1924 | Geneva

Five-Point Plan

The child that is backward must be helped.

By the present Declaration of the Rights of the Child, commonly known as the “Declaration of Geneva,” men and women of all nations, recognizing that mankind owes to the child the best that it has to give, declare and accept it as their duty that, beyond and above all considerations of race, nationality, or creed:

The child must be given the means requisite for its normal development, both materially and spiritually;

The child that is hungry must be fed; the child that is sick must be nursed; the child that is backward must be helped; the delinquent child must be reclaimed; and the orphan and the waif must be sheltered and succored;

The child must be the first to receive relief in times of distress;

The child must be put in a position to earn a livelihood, and must be protected against every form of exploitation;

The child must be brought up in the consciousness that its talents must be devoted to the service of fellow men.

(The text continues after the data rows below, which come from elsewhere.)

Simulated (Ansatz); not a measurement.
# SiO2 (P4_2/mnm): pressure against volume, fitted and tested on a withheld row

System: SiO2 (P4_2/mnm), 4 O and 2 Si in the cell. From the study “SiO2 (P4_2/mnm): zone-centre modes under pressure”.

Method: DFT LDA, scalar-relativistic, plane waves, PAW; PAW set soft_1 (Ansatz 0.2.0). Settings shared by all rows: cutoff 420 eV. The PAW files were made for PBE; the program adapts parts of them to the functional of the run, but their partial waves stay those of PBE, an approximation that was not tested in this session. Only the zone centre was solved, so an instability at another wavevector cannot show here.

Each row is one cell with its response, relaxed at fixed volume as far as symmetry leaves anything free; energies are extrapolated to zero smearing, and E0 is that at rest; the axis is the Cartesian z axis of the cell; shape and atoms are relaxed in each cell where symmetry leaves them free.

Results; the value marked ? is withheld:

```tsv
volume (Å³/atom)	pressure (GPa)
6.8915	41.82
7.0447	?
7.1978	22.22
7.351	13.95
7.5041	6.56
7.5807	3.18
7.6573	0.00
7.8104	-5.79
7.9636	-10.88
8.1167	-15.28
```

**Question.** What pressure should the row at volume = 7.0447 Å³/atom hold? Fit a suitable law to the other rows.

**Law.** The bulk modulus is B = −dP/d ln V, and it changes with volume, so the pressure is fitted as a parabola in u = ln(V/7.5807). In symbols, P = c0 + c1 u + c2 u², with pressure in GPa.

Black and white photograph of British social reformer Eglantyne Jebb at a desk.

Eglantyne Jebb

“Geneva Declaration of the Rights of the Child,” as endorsed by the League of Nations. Jebb and her sister Dorothy Buxton founded the Save the Children Fund in England in 1919 to help German and Austro-Hungarian children who were starving as a result of the still-in-force Allied blockade. That same year, at the Paris Peace Conference, the League of Nations was created. The international body adopted Jebb’s five points in 1924, and they served as the basis for the UN’s Declaration of the Rights of the Child in 1959.